I quote to him the recent remarks of Stephen Hester, the chief executive of the largely publicly owned RBS, in which he seemed simultaneously to say that RBS should pay little tax because it had made little profit, but also that it should pay big bonuses because its investment arm had made big profits. Wasn’t there some sort of contradiction? Mr King nods. The remark illustrates, he says, the clash between the needs of high-street banking and the ambitions of investment banking. The key question, in his view, is not why an individual bank says it needs to pay bonuses (the reason cited is always the need to keep talent), but: “Why do banks in general want to pay bonuses? It’s because they live in a 'too big to fail’ world in which the state will bail them out on the downside.” They are tempted to excessive risk and excessive payments: “It is very unproductive to single out individuals. Bankers were given incentives to behave the way they did. That’s what needs to change. We must resolve this problem.” He has high hopes that the independent banking commission will do so. In the Governor’s mind, this is not ultimately a technical but a moral question. It goes to the heart of whether people are ready to accept life in a free economy.
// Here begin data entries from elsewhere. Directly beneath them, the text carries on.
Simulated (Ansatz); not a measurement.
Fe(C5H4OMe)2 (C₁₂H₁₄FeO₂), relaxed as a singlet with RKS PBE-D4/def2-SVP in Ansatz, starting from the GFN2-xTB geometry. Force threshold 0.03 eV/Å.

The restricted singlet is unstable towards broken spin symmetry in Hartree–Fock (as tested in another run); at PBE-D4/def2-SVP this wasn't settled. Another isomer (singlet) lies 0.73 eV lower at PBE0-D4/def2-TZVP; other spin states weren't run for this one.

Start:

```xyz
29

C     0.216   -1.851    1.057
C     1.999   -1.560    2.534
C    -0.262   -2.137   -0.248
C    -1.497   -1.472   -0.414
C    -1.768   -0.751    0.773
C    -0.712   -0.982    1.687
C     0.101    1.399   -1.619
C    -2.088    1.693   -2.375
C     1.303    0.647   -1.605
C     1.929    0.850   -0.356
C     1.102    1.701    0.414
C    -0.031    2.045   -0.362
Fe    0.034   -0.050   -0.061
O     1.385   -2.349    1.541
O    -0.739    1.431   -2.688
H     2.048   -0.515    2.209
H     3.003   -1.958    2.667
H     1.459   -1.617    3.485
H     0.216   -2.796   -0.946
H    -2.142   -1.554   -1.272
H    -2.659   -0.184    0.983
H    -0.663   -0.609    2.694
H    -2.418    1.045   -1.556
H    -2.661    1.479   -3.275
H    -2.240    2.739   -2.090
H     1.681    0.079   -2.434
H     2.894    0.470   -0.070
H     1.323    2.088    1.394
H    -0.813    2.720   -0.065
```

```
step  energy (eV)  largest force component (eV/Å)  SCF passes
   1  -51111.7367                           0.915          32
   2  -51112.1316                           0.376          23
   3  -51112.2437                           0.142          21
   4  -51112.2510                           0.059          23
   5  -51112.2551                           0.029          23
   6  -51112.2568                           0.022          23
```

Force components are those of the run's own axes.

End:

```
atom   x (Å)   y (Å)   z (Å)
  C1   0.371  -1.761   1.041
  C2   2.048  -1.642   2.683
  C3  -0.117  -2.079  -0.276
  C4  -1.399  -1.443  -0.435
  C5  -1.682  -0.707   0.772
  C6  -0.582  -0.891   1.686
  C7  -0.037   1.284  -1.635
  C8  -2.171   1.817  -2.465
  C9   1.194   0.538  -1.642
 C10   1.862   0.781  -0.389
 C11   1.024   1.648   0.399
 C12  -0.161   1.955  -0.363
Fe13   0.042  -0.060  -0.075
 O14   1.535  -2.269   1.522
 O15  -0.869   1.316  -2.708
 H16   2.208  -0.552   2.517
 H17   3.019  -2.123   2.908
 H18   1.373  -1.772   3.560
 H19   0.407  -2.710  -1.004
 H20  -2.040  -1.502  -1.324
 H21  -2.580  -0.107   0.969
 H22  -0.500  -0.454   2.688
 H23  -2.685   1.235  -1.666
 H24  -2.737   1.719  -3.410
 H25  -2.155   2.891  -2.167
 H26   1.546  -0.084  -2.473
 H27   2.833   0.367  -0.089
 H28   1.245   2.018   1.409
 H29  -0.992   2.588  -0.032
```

Over the past 30 years, he says: “We changed Britain away from a sclerotic economy with inefficiencies and problems in labour relations. Everyone got to the point where we no longer expected government to bail us out. Everyone bought in to market discipline. We were all better off. It was working very successfully.” But now, people have every right to be angry, because “out of what seems to them a clear blue sky”, the crisis comes, they find they do lose their jobs and there’s the sharpest fall in world trade since the 1930s. “But, surprise, surprise, the institutions bailed out were those at the heart of the crisis. Hedge funds were allowed to fail, 3,000 of them have gone, but banks weren’t.” Could there be a repeat? “Yes! The problem is still there. The 'search for yield’ goes on. Imbalances are beginning to grow again.”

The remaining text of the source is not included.